Right-handed reliever Juan Gustavo Minaya came to the Twins in 2020.  He was born in Maimon, Dominican Republic and signed with Houston as a free agent in 2008.  He didn't do much in his early minor league years, but the Astros stuck with him, and he finally broke through with a good season in AA in 2015.  He did fairly well, but nothing to shout about, in AAA in 2016 and was waived in late June, claimed by the White Sox.  For the next four seasons he bounced back-and-forth between AAA and Chicago, going 6-4, 3.93, 1.43 WHIP in 125 games (128.1 innings).  He struck out a lot of people and kept the ball in the ball park, but he also walked quite a few people.  He was a free agent after the 2019 season and signed with Minnesota for 2020.  He did not play that year, but started 2021 in AAA.  He did okay, but again nothing special, in AAA, but was called up for about a week at the end of May and came up to stay in mid-July.  He did better than one would expect--still walking too many, but also striking out a bunch and not giving up that many hits. He could not replicate that in 2022--he had a poor year in AAA, did not get much accomplished in six games in the majors, and was released in early September.  He signed with Washington and is in AAA there. As a Twin, he was 3-1, 3.08, 1.37 WHIP in 49.2 innings (35 games).  He turns thirty-two today.  He'll probably go to spring training with someone in 2023.

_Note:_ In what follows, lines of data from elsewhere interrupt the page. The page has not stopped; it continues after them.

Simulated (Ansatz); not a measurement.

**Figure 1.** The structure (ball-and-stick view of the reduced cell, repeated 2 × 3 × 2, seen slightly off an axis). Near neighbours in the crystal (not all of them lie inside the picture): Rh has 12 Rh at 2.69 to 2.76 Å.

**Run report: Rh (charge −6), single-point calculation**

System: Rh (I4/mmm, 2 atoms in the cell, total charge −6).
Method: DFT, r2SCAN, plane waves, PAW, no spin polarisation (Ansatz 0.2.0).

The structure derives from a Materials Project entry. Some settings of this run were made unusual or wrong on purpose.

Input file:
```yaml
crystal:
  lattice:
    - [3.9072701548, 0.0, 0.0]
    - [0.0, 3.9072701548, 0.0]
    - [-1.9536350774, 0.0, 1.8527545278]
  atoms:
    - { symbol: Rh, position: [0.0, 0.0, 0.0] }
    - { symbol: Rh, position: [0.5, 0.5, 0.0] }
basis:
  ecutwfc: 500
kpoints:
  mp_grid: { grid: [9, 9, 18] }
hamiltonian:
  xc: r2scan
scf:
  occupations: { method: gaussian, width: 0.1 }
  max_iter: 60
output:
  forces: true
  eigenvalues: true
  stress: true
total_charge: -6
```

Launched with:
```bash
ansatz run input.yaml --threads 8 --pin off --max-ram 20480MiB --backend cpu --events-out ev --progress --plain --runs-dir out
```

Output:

Right-hander Beau Ray Burrows came to the Twins in 2021.  He was born in Fort Worth, went to high school in Weatherford, Texas, and was drafted by Detroit in the first round in 2015.  He pitched well in the low minors, did okay in AA, but that's about as good as it's gotten for him.  He posted a 5.51 ERA and a 1.53 WHIP in AAA in 2019.  There was, of course, no minor league season in 2020, but he made five appearances in the majors going 0-0, 5.40 in 6.2 innings for the Tigers.  He started 2021 in AAA for Detroit, continued to pitch poorly, and was waived and claimed by Minnesota.  He has continued to pitch poorly in AAA for them, going 2-4, 5.59.  Despite that, he was allowed to pitch 5.1 innings for the Twins in 2021, going 0-1, 12.54, 2.36 WHIP.  His major league numbers, thus, are 0-1, 10.70, 1.98 WHIP.  He signed with the Dodgers in 2022 and has had a poor year in AAA.  His career AAA numbers are 12-18, 6.10, 1.61 WHIP in 225.2 innings.  He turns twenty-six today.  There's obviously something teams like about him, but until he shows signs that he can actually get the job done, there's no reason for Beau Burrows to be pitching in the majors.

Right-hander Marcos Antonio Diplan did not play for the Twins, but was in AA for them for about six weeks in 2019.  He was born in Santiago, Dominican Republic, and signed as a free agent with Texas in 2013.  He struck out a lot of guys, but also walked a lot of guys, and other than strikeout totals didn't really show much through 2019.  Texas traded him to Milwaukee before the 2015 season, and the Brewers sold him to Minnesota at the July deadline in 2019.  The Twins sent him to AA, where he went 0-1, 4.09, 1.55 WHIP with 10 strikeouts and seven walks in eleven innings.  The Twins waived him in mid-September and he was claimed by Detroit.  He never played for the Tigers, though, as he was waived again in early December and claimed by Baltimore.  He was in AAA most of the season and was not terrible, but not anything great, either.  Still, the Orioles called him up in early August and put him in the bullpen.  He's actually did better than one would expect, going 1-0, 4.98, 1.25 WHIP in eighteen games.  He spent most of 2022 in AAA, appearing in five games in the majors.  The Orioles released him in early August.  He turns twenty-six today.  He clearly has some talent, and if he could just learn to throw strikes he could be a pretty good pitcher.  Of course, there have been many pitchers of whom that could be said.